Registration No. 333-__________

SECURITIES AND EXCHANGE COMMISSION
Washington, D.C. 20549


FORM S-8
REGISTRATION STATEMENT
Under
THE SECURITIES ACT OF 1933


OSHKOSH TRUCK CORPORATION
(Exact name of registrant as specified in its charter)

Wisconsin   39-0520270
(State or other jurisdiction of incorporation or organization)  (I.R.S. Employer Identification No.)

2307 Oregon Street
P. O. Box 2566
Oshkosh, Wisconsin 54903

(Address of principal executive offices) (Zip Code)

Oshkosh Truck Corporation
2004 Incentive Stock and Awards Plan

(Full title of the plan)



Bryan J. Blankfield, Esq.
Executive Vice President, General Counsel and Secretary
Oshkosh Truck Corporation
2307 Oregon Street
P. O. Box 2566
Oshkosh, Wisconsin 54903
(920) 235-9151
Copy to:

Patrick G.Quick, Esq.
Foley & Lardner LLP
777 East Wisconsin Avenue
Milwaukee, Wisconsin 53202
(414) 271-2400
(Name, address and telephone number,
including area code, of agent for service)

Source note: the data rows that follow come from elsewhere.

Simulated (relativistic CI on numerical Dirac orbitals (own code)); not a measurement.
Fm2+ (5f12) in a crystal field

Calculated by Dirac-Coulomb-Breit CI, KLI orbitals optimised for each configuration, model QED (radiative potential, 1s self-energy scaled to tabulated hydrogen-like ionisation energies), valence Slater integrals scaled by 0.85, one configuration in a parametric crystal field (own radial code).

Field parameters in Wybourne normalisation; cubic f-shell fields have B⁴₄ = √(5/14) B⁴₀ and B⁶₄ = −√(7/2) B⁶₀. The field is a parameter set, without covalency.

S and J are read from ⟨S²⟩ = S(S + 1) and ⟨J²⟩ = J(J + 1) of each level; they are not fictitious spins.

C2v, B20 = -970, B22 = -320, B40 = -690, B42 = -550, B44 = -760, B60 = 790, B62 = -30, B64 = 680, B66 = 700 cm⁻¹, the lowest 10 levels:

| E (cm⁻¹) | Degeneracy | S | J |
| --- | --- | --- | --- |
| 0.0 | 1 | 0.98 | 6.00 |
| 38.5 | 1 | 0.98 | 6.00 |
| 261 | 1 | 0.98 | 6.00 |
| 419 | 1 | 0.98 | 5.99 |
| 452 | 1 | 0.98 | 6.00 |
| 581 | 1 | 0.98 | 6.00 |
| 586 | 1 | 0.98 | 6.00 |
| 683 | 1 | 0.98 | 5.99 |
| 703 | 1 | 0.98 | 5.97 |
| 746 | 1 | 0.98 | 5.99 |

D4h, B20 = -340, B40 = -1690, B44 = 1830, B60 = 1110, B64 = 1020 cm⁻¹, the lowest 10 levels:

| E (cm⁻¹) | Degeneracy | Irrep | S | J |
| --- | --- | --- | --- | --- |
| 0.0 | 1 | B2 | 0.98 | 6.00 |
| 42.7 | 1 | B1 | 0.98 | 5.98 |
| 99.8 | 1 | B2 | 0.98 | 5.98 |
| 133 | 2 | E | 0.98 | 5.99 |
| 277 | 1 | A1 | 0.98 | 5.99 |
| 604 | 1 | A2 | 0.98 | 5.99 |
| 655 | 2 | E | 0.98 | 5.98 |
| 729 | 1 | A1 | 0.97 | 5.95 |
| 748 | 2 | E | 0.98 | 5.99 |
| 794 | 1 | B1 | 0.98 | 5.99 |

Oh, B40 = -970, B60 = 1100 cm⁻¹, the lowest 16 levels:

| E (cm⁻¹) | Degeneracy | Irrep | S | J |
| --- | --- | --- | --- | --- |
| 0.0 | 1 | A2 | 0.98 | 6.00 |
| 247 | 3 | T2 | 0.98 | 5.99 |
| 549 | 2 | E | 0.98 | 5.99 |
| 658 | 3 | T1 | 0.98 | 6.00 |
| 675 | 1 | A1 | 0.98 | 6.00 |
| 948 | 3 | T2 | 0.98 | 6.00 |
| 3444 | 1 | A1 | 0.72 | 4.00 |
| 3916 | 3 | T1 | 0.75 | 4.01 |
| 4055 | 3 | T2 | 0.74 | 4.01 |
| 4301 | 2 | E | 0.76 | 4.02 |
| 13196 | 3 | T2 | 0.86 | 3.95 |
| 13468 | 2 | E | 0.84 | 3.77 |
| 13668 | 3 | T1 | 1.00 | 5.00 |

CALCULATION OF REGISTRATION FEE

Title of Securities to be Registered


Amount to be Registered

Proposed Maximum
Offering Price Per Share

Proposed Maximum
Aggregate Offering Price

Amount of
Registration Fee

Common Stock, $.01 par value 2,200,000 shares (1) $54.38 (2) $119,636,000.00 (2) $15,157.89 (1)
Preferred Share Purchase Rights 1,466,667 rights (1) (3) (3) (3)

(1) 8,650 shares of Common Stock (and related Preferred Share Purchase Rights), and the corresponding registration fee of $21.48 that has been previously paid by the Registrant, are being carried forward from Registrant's earlier Registration Statement on Form S-8 (Registration No. 333-81681).



(2) Estimated pursuant to Rule 457(c) under the Securities Act of 1933 solely for the purpose of calculating the registration fee based on the average of the high and low prices for Oshkosh Truck Corporation Common Stock on the New York Stock Exchange on April 23, 2004.

(3) The value attributable to the Preferred Share Purchase Rights is reflected in the market price of the Common Stock to which the Rights are attached.


        In addition, pursuant to Rule 416(a) under the Securities Act of 1933, this Registration Statement also covers an indeterminate amount of additional shares of Common Stock (and related Preferred Share Purchase Rights) that may be offered or sold pursuant to the employee benefit plan described herein as a result of stock splits or stock dividends.

        Pursuant to Rule 429 under the Securities Act of 1933, the Prospectus referred to herein also relates to the Registrant’s Registration Statement on Form S-8 (Registration No. 333-81681).

PART I

INFORMATION REQUIRED IN THE SECTION 10(a) PROSPECTUS

        The document or documents containing the information specified in Part I are not required to be filed with the Securities and Exchange Commission (the “Commission”) as part of this Form S-8 Registration Statement.

PART II

INFORMATION REQUIRED IN THE REGISTRATION STATEMENT

Item 3.   Incorporation of Documents by Reference.

        The following documents filed with the Commission by Oshkosh Truck Corporation (the “Company”) are hereby incorporated herein by reference:

        1.      The Company’s Annual Report on Form 10-K for the fiscal year ended September 30, 2003.

        2.      All other reports filed by the Company since September 30, 2003 pursuant to Section 13(a) or 15 (d) of the Securities Exchange Act of 1934, as amended.

        3.      The description of the Company’s Common Stock contained in the Company’s Registration Statement on Form 8-A dated June 21, 2002, including any amendment or report filed for the purpose of updating such description.

        4.      The description of the Company’s Preferred Share Rights contained the Company’s Registration Statement on Form 8-A, dated June 21, 2002, including any amendment or report filed for the purpose of updating such description.

        All documents subsequently filed by the Company pursuant to Sections 13(a), 13(c), 14 or 15(d) of the Securities Exchange Act of 1934, as amended, after the date of filing of this Registration Statement and prior to such time as the Company files a post-effective amendment to this Registration Statement which indicates that all securities offered hereby have been sold or which deregisters all securities then remaining unsold shall be deemed to be incorporated by reference in this Registration Statement and to be a part hereof from the date of filing of such documents.

        The Company’s audited financial statements for the year ended September 30, 2001 appearing in the Annual Report on Form 10-K for the year ended September 30, 2003 have been audited by Arthur Andersen LLP, independent public accountants, as indicated in their report with respect thereto, and are incorporated by reference in this Registration Statement in reliance upon the authority of said firm as experts in giving said report.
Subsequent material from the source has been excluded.